Monday, Aug. 04, 1980
The Politics of Terror
As the killings mount, the army watches
Everybody who was anybody in Ankara should have attended the Belgian embassy's National Day reception last week. But as the evening wore on, the partying diplomats and politicians made a chilling observation: not a single Turkish general or admiral was present. Within hours of the reception, rumors were sweeping Turkey's capital that the country's top military commanders were in an emergency meeting plotting a takeover. As it turned out, the officers were merely attending a military wedding, but the wave of jitters was a barometer of the mood in a country where terrorist violence has claimed 2,000 lives this year and personal rivalries have stalemated the political process.
The latest alarms were triggered by the fact that terrorism, once largely confined to vendettas between extremists of the left and right, has burst into the highest echelons. In the past two months, four politicians of national rank--left and right in turn--have been murdered:
> On May 26, Gun Sazak, the deputy leader of the far-right National Action Party, was shot dead by leftists.
> On July 15, Abdurrahman Koksaloglu, a left-of-center politician, was gunned down, presumably by rightists. He was the first member of parliament to become a victim.
> On July 19, Nihat Erim, Prime Minister in 1971-72, was "executed" by the Dev-Sol (Revolutionary Left).

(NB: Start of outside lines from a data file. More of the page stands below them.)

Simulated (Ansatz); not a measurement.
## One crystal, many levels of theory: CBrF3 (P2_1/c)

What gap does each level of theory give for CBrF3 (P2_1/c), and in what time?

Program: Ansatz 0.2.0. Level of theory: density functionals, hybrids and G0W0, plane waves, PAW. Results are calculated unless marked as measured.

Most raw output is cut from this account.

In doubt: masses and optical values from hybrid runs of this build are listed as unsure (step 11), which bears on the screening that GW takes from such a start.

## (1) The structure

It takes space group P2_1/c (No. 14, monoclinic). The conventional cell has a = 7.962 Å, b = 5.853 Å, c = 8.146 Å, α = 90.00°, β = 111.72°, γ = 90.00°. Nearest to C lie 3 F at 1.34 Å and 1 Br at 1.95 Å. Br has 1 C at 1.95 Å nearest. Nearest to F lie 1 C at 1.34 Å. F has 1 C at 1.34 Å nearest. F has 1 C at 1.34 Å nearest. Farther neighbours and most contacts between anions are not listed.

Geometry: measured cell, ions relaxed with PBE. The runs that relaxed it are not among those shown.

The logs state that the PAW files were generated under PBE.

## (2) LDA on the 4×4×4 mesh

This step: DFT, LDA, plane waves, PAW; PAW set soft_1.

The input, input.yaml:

> On July 22, terrorists killed Kemal Turkler, leader of the metalworkers union and former head of DISK, the Confederation of Revolutionary Labor Unions.
Turkey has been bedeviled by leftist violence since the late 1960s; with the rightists increasingly hitting back over the past ten years, the mood of violence is reaching a dangerous level. Gangs of extremists from both sides compete to take over and dominate whole villages and neighborhoods. Recently the army had to move into the Black Sea town of Fatsa, where a leftist government had assumed power with the help of an underground revolutionary group and was running things its own way. Sadly, the country's political leaders have been unable to unite completely in the face of the terrorist tide. Premier Sueleyman Demirel and Opposition Leader Buelent Ecevit have distrusted each other for years. Late last week the two leaders huddled privately and managed to agree to support a limited package of new antiterrorist legislation. Otherwise, they have so far refused even to cooperate in the election of a new President, a post that remains unfilled after more than 100 indecisive parliamentary ballots in four months.
While the military has issued dire warnings that it will "not allow Turkey to be trampled underfoot by those who want to split the country," the soldiers appear unwilling to be dragged into a coup. Senior officers privately admit that there is little they can do to stop the killings beyond what they are already doing in the 20 provinces in which the army administers martial law. Moreover, intervention by the army would upset Turkey's Western allies, which are in no mood to tolerate a military dictatorship in a NATO country. A coup would also jeopardize the flow of Western aid and bank credits, key factors in Demirel's effort to prop up Turkey's sagging economy.